I am back from a 2-day trip to the far west of Alaska. On Monday (Nov. 28), Laura Keene and I flew from Anchorage to Gambell with a 3-plus hour stop in Nome. In Nome, we hired a cab and went looking for McKay’s Buntings. We checked out an in-town spot, added seed to the place where these buntings have been seen in past years, and waited. Nothing. We then went to Round the Clock Road, another place for them, and soon saw a flock of about 30 buntings, may of which were very white – MCKAY’S BUNTINGS! They did not stay around for photos, however, so we spent time driving around, trying to figure out where they had gone. Just before it was time to get on our plane to Nome, we found one female bunting and then two more joined it on Round the Clock Road north of town. Our photos show at least one of these last three birds was light enough to be a McKay’s, but it is possible there was/were 1-2 darker Snow Bunting females too. Since I am scheduled to go back to Nome tomorrow, I hope to get better views and photos of males then.
So, we arrived in Gambell just before 4 pm, when it was already past sunset and into twilight. After hurriedly putting our belongings in the lodge, we walked fast out to look for our goal bird. Clarence Irrigoo, who had originally found it and Brad Benter, who had come on our same flight, were out at the site, and as we arrived, we too saw the PINE BUNTING, a VERY RARE bird for the continent! Until it got dark we followed it around as it mostly hopped on the ground, ate wild seeds, and did short flights. Clarence had put out seed in the area, which it visited at least once. The only other birds seen were Common Ravens and gulls (seemed to be mostly/all Glaucous Gulls).
The next morning at about 10:30 am, before dawn, we were back out there and so was the Pine Bunting, and a few more birders who had come in on an early morning flight.
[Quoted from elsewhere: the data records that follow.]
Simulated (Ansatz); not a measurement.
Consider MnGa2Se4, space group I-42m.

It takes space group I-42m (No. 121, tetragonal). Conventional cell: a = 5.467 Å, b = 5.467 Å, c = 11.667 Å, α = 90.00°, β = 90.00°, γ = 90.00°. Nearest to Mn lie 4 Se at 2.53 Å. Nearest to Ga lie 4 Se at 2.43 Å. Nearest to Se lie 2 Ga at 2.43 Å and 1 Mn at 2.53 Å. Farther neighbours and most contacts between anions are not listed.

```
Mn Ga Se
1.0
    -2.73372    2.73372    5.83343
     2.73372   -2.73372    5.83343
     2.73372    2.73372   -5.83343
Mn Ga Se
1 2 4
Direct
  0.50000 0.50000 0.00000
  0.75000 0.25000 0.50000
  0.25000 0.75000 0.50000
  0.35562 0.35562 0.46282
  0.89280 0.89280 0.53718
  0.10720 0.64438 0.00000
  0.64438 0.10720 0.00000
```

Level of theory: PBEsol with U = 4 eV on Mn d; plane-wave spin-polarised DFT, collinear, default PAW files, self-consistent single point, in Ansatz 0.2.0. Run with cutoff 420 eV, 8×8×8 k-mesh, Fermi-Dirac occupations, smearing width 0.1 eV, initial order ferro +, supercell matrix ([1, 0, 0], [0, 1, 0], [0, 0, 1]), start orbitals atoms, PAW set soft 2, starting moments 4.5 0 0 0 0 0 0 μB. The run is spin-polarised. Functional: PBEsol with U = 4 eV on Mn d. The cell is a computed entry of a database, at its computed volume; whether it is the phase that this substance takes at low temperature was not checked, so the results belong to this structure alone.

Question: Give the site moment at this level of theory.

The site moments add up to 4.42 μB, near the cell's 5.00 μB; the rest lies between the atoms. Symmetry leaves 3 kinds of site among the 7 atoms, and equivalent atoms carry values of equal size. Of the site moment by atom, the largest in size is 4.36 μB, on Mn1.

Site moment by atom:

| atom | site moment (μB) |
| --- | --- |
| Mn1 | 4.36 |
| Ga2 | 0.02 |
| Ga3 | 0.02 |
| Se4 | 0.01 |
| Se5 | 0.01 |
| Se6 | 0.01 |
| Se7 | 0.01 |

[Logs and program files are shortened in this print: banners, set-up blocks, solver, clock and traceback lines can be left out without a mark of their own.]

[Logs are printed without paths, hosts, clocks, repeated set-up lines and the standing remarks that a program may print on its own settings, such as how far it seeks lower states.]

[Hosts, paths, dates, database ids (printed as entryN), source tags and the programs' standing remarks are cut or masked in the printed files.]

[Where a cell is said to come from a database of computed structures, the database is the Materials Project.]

Other birds seen included thousands of very distant eiders (believed to be mostly Spectacled), Long-tailed Ducks, Black Guillemots, Glaucous Gulls, a couple of Crested Auklets, and Common Ravens.
It was a beautiful day, about 20 degrees, with periodic snow showers. Because the sun was so low, whenever we could see the sun, it seemed like it was about to set.
THANK YOU CLARENCE for a spectacular bird find and for letting us all know about it!